Vance protected her colt from the claim box, running in allowance races for three seasons before consigning him to Belmont’s horses of racing age sale at the end of 1993. He was purchased for $25,000 by Roy and Carol Ann Farrell and sent to trainer Pam Shavelson at Philadelphia Park (now Parx Racing) for the start of the 1994 season.

Giangiulio saw Harry the Hat in the entries and immediately honed in on the horse’s exceptional bloodlines. He knew Shavelson and the Farrells casually, but enough to approach them with a proposition.

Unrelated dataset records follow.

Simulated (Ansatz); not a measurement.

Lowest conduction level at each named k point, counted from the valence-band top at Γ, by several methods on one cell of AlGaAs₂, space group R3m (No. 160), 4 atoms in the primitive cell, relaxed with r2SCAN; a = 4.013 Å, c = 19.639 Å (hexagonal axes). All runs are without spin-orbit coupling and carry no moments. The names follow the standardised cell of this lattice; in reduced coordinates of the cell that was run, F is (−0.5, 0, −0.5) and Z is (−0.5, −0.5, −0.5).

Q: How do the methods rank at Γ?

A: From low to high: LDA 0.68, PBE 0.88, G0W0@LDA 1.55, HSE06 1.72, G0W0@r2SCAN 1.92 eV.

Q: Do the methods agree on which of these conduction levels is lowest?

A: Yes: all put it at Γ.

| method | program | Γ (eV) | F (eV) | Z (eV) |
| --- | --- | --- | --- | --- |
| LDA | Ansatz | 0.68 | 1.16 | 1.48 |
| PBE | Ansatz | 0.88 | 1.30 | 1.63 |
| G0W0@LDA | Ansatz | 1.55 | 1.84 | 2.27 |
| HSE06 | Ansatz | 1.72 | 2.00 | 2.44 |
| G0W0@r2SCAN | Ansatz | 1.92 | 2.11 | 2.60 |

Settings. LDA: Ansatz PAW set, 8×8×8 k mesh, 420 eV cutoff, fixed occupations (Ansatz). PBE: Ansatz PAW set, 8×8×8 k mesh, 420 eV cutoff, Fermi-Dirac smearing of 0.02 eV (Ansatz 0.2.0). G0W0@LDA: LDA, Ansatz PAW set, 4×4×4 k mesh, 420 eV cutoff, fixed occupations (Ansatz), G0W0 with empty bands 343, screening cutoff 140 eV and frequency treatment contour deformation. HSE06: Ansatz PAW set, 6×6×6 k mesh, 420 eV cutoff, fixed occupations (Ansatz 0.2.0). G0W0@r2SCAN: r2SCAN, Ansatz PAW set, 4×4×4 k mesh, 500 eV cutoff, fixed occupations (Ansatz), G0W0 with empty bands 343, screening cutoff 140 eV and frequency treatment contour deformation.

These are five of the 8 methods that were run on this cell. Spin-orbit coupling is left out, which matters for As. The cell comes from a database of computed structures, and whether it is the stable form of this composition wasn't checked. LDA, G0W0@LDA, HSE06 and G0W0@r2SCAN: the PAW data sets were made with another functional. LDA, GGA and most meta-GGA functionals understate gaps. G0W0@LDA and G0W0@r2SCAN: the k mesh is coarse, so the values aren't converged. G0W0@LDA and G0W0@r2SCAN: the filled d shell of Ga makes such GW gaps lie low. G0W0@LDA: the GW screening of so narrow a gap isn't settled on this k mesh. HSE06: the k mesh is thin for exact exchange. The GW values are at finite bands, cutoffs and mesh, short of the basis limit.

“I talked to Pam, and then every time Harry ran, I went to the track. He was drop-dead gorgeous, just extra-special. And I talked to Mr. Farrell to the point where he finally said to me ‘Look, leave me alone . . . it’s his last year, and you’re gonna get the horse.’ So I said to Pam, ‘Listen, if I get this horse I’ll take care of you. Put in a good word; you know what we do here [at the farm] – he’ll have a long and happy life.’ She said – and I’ve never forgotten this and have loved her for it every minute – ‘I don’t want any money, I just want you to take care of my horse.’ ”

Giangiulio exceeded his end of the bargain. A past president of the Pennsylvania Horse Breeders Association and board member for 42 years, Giangiulio has owned Castle Rock Farm with his sister, Barbara Geraghty, since 1979. Farm manager June Hillman has held her post since 1995, shortly after Harry the Hat arrived. At one point, the first initials of the Castle Rock stallion roster spelled out the acronym for the breeders’ association: Power of Mind, Harry the Hat, Bombardier and Alyten.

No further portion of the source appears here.